I first became interested in canning because I grew up eating my Memere’s pickles, chili sauce, and other canned goods. They were always delicious, and that gave me an appreciation for home-preserved food early on.
Roughly six years ago, a friend of mine invited me to can salsa with her. That day was a lot of fun and it was my first hands-on experience with canning. My mother-in-law, Debbie, and my dad also enjoy pickling foods, which makes it even more meaningful to me. I’ve learned a bit from all of them and then took it a step further by taking a canning course from Homesteading Family. I highly recommend this course if you want to learn how to can because it’s very thorough and emphasizes proper techniques for safe canning.
I really like the expression that “canning is not an art, it’s a science.” You have to follow the rules carefully, because while jars of preserved food look nice, the safety of what’s inside matters most. Years ago, people often canned in ways we now know weren’t safe, but we now have tested methods that ensure canned food is safe to eat.
Personally, I enjoy both water bath canning and pressure canning. Water bath canning is great for things like dill pickles, dill carrots, beets, and chili sauce—the foods I grew up eating from my Memere’s kitchen. But I actually prefer pressure canning because it allows me to put up full meals, like soups, moose meat, or jars of green beans that are ready to use in the winter.

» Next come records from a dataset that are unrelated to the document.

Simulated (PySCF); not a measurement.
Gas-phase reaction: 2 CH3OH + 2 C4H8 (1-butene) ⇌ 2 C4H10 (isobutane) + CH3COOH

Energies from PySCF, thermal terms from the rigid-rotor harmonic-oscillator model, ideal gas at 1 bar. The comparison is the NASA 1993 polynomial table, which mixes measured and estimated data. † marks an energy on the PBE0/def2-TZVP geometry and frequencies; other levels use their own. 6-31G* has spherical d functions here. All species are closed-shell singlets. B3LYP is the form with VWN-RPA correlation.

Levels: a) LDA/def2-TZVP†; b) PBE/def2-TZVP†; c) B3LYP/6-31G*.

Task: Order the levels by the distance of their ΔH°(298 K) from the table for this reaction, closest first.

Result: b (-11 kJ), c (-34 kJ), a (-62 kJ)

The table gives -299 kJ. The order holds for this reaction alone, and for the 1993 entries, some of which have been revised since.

Another reason I love canning is how satisfying it feels to have a pantry stocked full of foods I’ve preserved myself. My favorite part of the process is the next morning, checking all the jars, finding that they’ve sealed, wiping them down, and labeling the lids. There’s nothing like seeing rows of jars, ready to feed my family.
When it comes to recipes, I mostly use these 2 resources:
• Bernardin Complete Book of Home Preserving: 400 Delicious and Creative Recipes for Today
• The Complete Guide to Pressure Canning: Everything You Need to Know to Can Meats, Vegetables, Meals in a Jar, and More
I stick to recipes that are approved by certified food safety standards (FDA and the National Center for Home Food Preservation). If I do make substitutions, they’re only the ones I’ve learned are safe through the Homesteading Family course. For example, you can safely remove ingredients, swap spices, or replace one type of pepper with another. What you can’t do is add extra ingredients, since that changes the tested recipe.
Some substitutions I often make include:
• Replacing green bell peppers with jalapeños
• Removing celery (or any vegetable) if I don’t have it
• Exchanging spices but keeping the same total quantity
• *I’ll always keep the same vinegar to water ratio, the acid that keeps the preserve
safe.
Canning has become something I really enjoy because it connects me to foods I’ve loved since childhood, gives me safe and ready meals for my family, and makes the most of seasonal produce.
Finally, I want to say thank you everyone who has purchased my canned goods at Connolly’s Hive, from Connolly Farm. This is a passion of mine that I truly enjoy doing for you, and it brings me great satisfaction knowing that people enjoy what I’ve made.
That’s what makes all the effort in canning worth it.